It's also notable that while virtually all the aggressive questioning of Palin has been on her troopergate scandal, her manifest lack of qualifications, ties to a political party that embraces secession, etc. Schmidt focused on stories that if you look closely were actually never written. Yes, there was a storm of speculation on blogs. And maybe reporters followed up with inquiries. But who published any of it? Think about that for a second.

It's interesting that Josh's definition of "stories" and "published" is at odds with "blogs." He may be one of the kings of new media, but his orientation is still solidly in the established print world from whence he came. There's nothing wrong with that, of course. I was a voracious reader of The New Republic in the late eighties and early nineties, and while you couldn't pay me to read it today, TNR alums Michael Kinsley and Josh Marshall are on my short list of essential writers.

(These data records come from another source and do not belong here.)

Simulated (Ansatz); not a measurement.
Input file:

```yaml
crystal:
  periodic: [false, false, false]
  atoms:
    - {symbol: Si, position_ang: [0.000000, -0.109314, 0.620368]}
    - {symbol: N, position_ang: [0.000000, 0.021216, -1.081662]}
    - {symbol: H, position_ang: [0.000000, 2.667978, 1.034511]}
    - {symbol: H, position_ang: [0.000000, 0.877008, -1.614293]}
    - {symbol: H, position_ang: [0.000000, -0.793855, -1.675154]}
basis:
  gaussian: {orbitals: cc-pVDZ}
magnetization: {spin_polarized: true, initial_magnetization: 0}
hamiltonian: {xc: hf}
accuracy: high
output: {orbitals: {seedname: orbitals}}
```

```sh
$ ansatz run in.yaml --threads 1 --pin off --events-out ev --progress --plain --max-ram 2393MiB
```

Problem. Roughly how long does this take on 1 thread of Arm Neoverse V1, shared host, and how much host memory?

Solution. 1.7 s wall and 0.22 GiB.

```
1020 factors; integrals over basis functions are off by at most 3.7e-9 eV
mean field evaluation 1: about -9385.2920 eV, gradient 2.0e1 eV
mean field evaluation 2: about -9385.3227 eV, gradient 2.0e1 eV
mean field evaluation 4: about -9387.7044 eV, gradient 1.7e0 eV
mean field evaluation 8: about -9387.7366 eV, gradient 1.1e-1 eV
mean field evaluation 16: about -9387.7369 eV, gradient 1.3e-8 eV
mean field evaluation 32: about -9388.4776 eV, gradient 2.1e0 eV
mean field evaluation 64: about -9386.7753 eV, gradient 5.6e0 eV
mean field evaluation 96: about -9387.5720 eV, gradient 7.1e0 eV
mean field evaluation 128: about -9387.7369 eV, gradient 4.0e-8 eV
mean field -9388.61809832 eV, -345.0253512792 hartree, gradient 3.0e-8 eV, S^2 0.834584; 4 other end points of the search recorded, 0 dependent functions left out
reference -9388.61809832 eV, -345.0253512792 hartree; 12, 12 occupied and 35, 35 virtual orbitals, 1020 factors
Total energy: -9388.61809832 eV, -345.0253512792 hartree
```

This leads to another point. The evolution of blogs and online media arguably began with Slate.com, a Microsoft property given insta-gravitas by Michael Kinsley. But it blossomed with people like Glenn Reynolds (give the devil his due), Josh Marshall, and Eric Alterman's blogs. In part because it was not shaped by traditional media powerhouses like the New York Times, the online blogosphere has always been more wry, more knowing, and more inside baseball. Even though Marshall, Kinsley, and Alterman were trained journalists, their journalistic background was in detail rich long form articles in magazines with sophisticated readership. This is also, of course, a function of the readership of blogs. Although blog readership is becoming more heterogeneous, it is still the province of the well-educated.

A month or two ago, I was at a friend's house with some time to kill and picked up a copy of Time. I flipped to a story on Obama. After a steady online diet of sophisticated analysis about politics, the article was almost unreadable. The article was fawning and as an Obama head, I was fine with that. But the detail selection made me alternate between "yeah, of course" and "that's bullshit."

I felt the same way today when I read a New York Times article on Apple's recent coy announcement of possible Ipod news. The Times saw fit to observe "Apple, which also makes iPhone devices. . ."

I can summarize my feelings in the words of Louis C. K. when he is in the post office and an old lady tells him that she was there on Wednesday and there was also a line, "Oh my god, you fucking old [Grey] lady, that's amazing!" (Watch at 2:00) I mean, really NYT? Why not explain that telephonic devices use the miracle of sound traveling across wires to allow people to have conversations with other people who are as far away as Kansas!?

The readership of the New York Times is perfectly well educated. So I guess what I am getting at is that there is a serious cultural divide emerging between old and new media. Though Rachel Sklar recently observed in her report from the HuffPo Luncheon:

if the new media savvy Josh Marshalls of the world still think of strict distinctions between blog posting and establishment papers, where you brush off a blog posting but something published in newsprint is a big deal, we may be a little fashion forward in declaring the death of old media.